Help designing architecture in Power BI, appending multiple fact tables

Hi!

 

I have data sources, total of 13 SQL Server databases, that are identical but I would like to have them as one data model in Power BI Service. My challenge is, I don't know how it could be done efficiently enough and don't know where to even start.

 

All databases are already modeled as star schema. All ID columns that are used in relationships are globally unique.
For dimensions I can create SQL query where I use union to have results from all databases:
SELECT * FROM db1.dbo.dimension
UNION
SELECT * FROM db2.dbo.dimension
UNION
SELECT * FROM db3.dbo.dimension
UNION
... etc.

This is fast and can be done to all dimension.

 

The issue is the fact table in each database. The total of rows from all fact tables is currently 191 million rows. Averaging almost 15 million rows per database in a fact table. There is a datetime column available for incremental refresh (will reset 3 times in a year).

The refresh rate should be daily.

 

I'm not necessarily looking for a straight solution, but more like how should I approach this? I have tried to research if someone else has been in this situation and working with appending many big tables together. Because I have to append the tables together, can I leverage from incremental refresh? Full load of each fact table using dataflow doesn't take long, approx. 30 minutes and a few seconds after that with incremental refresh - but can I append them efficiently? Can incremental refresh be used to appended query?

 

I have a PPU license. Is this even possible and I'm wasting my time?

 

I appreciate all answers and help.

 

Kind regards,

4 REPLIES 4
lbendlin
Super User
Super User

Dataflows with incremental refresh is a meaningful approach in your scenario.  You can append these easily in Power Query, or you can even choose to UNION them in Power BI (if you are on a large enough capacity - not PPU).

 

Have you tried to UNION your fact tables on SQL?

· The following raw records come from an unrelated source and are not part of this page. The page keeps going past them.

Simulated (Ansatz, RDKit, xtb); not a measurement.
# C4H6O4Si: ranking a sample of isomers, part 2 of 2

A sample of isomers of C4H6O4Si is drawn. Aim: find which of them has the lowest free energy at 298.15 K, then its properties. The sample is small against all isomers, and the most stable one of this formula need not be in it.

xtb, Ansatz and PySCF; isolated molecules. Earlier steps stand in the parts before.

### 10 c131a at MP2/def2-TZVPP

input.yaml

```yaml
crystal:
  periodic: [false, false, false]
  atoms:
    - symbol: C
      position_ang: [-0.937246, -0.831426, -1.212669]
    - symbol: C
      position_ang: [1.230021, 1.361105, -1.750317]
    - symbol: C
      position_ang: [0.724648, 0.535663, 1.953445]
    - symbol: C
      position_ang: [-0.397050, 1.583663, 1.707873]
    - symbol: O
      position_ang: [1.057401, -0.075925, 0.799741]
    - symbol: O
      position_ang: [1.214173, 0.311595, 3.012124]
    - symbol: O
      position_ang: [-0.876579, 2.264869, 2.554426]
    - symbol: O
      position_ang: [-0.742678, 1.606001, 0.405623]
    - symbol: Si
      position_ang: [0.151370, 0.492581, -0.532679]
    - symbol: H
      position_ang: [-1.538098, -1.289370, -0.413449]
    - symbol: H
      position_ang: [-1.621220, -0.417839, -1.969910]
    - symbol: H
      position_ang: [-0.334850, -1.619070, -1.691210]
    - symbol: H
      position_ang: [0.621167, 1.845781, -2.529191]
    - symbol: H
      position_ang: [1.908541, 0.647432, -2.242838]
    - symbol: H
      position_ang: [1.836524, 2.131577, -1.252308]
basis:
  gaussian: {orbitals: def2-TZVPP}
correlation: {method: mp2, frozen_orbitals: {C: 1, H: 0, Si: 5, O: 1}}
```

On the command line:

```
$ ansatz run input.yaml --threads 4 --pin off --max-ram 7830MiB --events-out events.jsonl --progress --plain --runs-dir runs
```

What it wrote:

Thank you lbendlin for the answer. How should I setup the dataflows? Setup a dataflow for each source, meaning I have 13 dataflows with incremental refresh and then setup a new dataflow to another workspace where I append these dataflows as one with incremental refresh? Or should I create just one dataflow where all these 13 source are appended together and use the incremental refresh to the appended query?

I have no experience with incremental refresh so I'm not sure how it's or if it's evaluated by the source in different scenarios.

 

I cannot UNION these tables on SQL, since I only have read access to each database. Also, there are some transmissions I have to do in Power Query (all steps can be evaluated by source). But if I UNION them with SQL query, the steps in Power Query won't be evaluated by source anymore. Or it would be a horrendous SQL if I have the steps on the query and union.

I cannot UNION these tables on SQL, since I only have read access to each database.

Not sure why that would be a limitation?

 

Or it would be a horrendous SQL if I have the steps on the query and union.

Let the SQL query engine decide if it is horrendous.  General guidance is to do your transforms as far upstream as possible but not farther,

 

Let your data source natural refresh cadence define your dataflows structure.  Only refresh each source when required.   Appending dataflows in Power Query is usually fast if you refrain from additional transforms.

I'm not sure how would I take advantage of incremental refresh if I have all fact tables as one query in Power Query using UNION in native SQL query. 

Thank lbendlin, I got much information from these. I think I need to atleast try to UNION fact tables with SQL and Dataflows with append as a second option. And see what the query plans and data source queries are.